The Bonneville Power Administration and Portland General Electric have identified terms and conditions to be addressed in connection with their discussions concerning joint development of PGE’s proposed Cascade Crossing Transmission Project.

The terms and conditions include a broad range of technical studies, economic considerations and other work necessary for the parties to further evaluate the project and their scope of participation.

“PGE is committed to working with BPA and other regional utilities to develop a project that would help meet the state’s growing energy needs, including renewable power, and strengthen reliability of the Northwest’s grid,” said Bill Nicholson, senior vice president for customer service, transmission and distribution. “This agreement is part of a collaborative relationship with BPA to ensure we meet our respective customers’ transmission needs.”

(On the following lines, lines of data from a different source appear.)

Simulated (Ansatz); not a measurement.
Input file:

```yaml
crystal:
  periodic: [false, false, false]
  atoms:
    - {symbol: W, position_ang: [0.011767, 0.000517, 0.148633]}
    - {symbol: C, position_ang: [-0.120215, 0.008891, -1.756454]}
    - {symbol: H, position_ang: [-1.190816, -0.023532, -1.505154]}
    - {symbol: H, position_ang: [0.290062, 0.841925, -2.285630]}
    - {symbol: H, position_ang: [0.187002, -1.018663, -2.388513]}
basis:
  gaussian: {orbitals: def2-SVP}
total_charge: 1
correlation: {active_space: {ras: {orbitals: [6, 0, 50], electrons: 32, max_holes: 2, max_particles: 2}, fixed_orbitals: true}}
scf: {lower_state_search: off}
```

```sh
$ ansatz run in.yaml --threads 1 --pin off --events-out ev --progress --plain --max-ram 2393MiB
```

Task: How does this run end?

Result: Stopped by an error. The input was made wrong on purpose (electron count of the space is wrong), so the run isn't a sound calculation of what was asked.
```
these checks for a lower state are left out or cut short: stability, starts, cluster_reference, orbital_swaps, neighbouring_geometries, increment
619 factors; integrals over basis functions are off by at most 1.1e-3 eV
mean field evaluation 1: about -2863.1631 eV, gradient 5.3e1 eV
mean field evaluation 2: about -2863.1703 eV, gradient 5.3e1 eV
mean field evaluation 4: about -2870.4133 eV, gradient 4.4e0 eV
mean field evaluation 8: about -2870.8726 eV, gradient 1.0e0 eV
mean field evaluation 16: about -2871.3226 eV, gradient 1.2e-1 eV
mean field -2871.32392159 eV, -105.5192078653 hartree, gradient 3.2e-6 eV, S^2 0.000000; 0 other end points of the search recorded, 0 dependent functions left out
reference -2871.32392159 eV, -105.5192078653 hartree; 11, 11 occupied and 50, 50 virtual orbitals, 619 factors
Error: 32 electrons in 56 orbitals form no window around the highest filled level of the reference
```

“We continue to explore cost-effective ways to meet the region’s growing electricity needs,” said Brian Silverstein, BPA Transmission Services senior vice president. “We are always willing to explore ways to provide benefits to ratepayers throughout the Northwest and minimize the need for new transmission facilities.”

PGE has proposed Cascade Crossing, a 500-kV transmission line running from Boardman, Oregon, to the Salem, Oregon, area, to help meet Oregon’s growing energy needs, enhance reliability of the electrical grid and allow for development of more renewable power projects to help meet the state’s Renewable Portfolio Standard. The project would connect new and existing energy generating resources east of the Cascades to the Willamette Valley.

PGE previously executed memorandums of understanding for discussion surrounding Cascade Crossing with PacifiCorp, Idaho Power and the Confederated Tribes of Warm Springs (CTWS). In order to build the project, PGE must obtain approvals from the CTWS, state and federal governments. PGE has submitted a Notice of Intent to apply for an Energy Facility Site Certificate from the Oregon Energy Facility Siting Council and has applied to the federal government for right-of-way grants and special use authorization to cross federally managed lands. PGE is in the second year of what is expected to be more than a three-year permitting process, which includes a variety of opportunities for public input.